The Early Childhood Commission (ECC) is urging parents to utilise services provided at its 74 Parenting Places, to ensure that they can manage demanding situations in child-rearing.
Making the call at a recent mental health forum for parents and students, held at Paul Mountain Primary School in St. Catherine, Community Relations Manager at the Commission, Tanisha Miller, said once parents become anxious and stressed, they should go to a Parent Place, where they will be helped, along with their children.
“When you are not sure how to deal with your little ones (children) at home, when they are giving a lot of talking, and you think that they are just rude and disobedient, get the help,” she said.
Miss Miller said that no parent will be turned away from a Parent Place, and the children will be stimulated “while you are being counselled”.
The parish of St. Catherine has 13 Parent Places.
Miss Miller told the forum that the ECC also operates 132 Brain Builder Centres, which have nurses and day-care centres, and the services are free to parents.
“Meals are provided, trained teachers are there, and caregivers are there for you,” she told the audience.

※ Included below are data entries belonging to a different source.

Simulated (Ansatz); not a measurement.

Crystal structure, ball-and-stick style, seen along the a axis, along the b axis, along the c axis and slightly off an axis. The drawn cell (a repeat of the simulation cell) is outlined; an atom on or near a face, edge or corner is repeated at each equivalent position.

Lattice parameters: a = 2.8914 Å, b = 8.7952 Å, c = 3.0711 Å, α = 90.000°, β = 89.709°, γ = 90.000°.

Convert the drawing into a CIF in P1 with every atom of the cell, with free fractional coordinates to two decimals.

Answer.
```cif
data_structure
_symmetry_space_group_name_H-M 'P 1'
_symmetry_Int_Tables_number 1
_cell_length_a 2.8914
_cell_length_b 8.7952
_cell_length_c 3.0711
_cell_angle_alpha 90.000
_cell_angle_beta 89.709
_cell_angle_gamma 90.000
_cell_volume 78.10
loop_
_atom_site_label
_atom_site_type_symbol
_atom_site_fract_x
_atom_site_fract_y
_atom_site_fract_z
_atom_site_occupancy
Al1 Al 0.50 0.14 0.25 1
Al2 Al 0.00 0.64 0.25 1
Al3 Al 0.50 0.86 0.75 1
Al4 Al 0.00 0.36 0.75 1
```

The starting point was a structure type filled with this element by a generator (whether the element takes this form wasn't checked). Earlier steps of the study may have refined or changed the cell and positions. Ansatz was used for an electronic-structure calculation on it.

The Commission is an agency of the Ministry of Education and Youth and has comprehensive programmes designed to meet the language, physical, cognitive, creative, socio-emotional, spiritual, cultural, and school-readiness needs of children.
It was established by the Early Childhood Commission Act (2003), in keeping with the strategic goal of the Government of Jamaica to improve the quality of early childhood care, education and development within the early childhood sector.